Wednesday, January 18, 2006

The roots of Iran nuclear crisis and the solutions nobody wants to talk about

Today I have written 2 very long posts on this subject.

Firstly, about China and Russia and their relationship with Iran (nothing new):
The China-Iran-Russia axis has been dubbed "that other axis" by Asia Times' Jephraim P. Gundzik, who wrote June 9, 2005, that "Beijing's increasingly close ties with Moscow and Tehran will thwart Washington's foreign policy goal of expanding US security footholds in the Middle East, Central Asia and Asia. However, the primacy of economic stability will most likely prevent a proxy-style military confrontation, in Iran or North Korea, between China and the US."
And about the actual crisis. And its solutions as seen on an article of Victor Hanson:(the link it's not on the original post, I forgot to insert it, gluppp)
A) First is the ostrich strategy — see and hear no evil,
B) Alternatively, we could step up further global condemnation
C) A third, and often unmentionable, course is to allow the most likely intended target of nuclear Iran, Israel, to take matters into its own hands.
D) The fourth scenario is as increasingly dreaded as it is apparently inevitable — a U.S. air strike.
As I say in my post, the fact that most surprised me when I read the article, was that the possibility of a joint world attack is not even mentioned. Although everyone of them are just not very comfortable with the idea of having a nuclear Iran.

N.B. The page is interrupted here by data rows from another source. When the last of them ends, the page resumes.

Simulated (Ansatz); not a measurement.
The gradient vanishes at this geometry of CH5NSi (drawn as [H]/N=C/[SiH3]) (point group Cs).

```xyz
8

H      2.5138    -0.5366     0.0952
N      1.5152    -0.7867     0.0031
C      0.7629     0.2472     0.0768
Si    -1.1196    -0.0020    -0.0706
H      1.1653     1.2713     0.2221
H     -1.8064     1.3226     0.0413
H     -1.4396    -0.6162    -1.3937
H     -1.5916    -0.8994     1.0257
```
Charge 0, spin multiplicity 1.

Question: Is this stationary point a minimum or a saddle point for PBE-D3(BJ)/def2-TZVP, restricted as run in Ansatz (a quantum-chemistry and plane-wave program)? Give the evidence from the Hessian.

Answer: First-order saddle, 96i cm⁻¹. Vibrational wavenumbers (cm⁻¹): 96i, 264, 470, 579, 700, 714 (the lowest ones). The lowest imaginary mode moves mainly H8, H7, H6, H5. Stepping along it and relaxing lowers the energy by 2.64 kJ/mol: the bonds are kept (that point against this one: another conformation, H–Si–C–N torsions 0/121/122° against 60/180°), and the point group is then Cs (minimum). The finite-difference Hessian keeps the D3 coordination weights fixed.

And oh, well, the Oscar for an ambigous expression goes to:
The question of sanctions against Iran puts the cart before the horse - sanctions are in no way the best, or the only, way to solve the problem
Sergey Lavrov Russian foreign minister
Marvellous, eh? What are those solutions??? Why he does not state them?

1 comment:

Pastorius said...

That guys statement may go down in history next to Neville Chamberlain's "Peace in out time."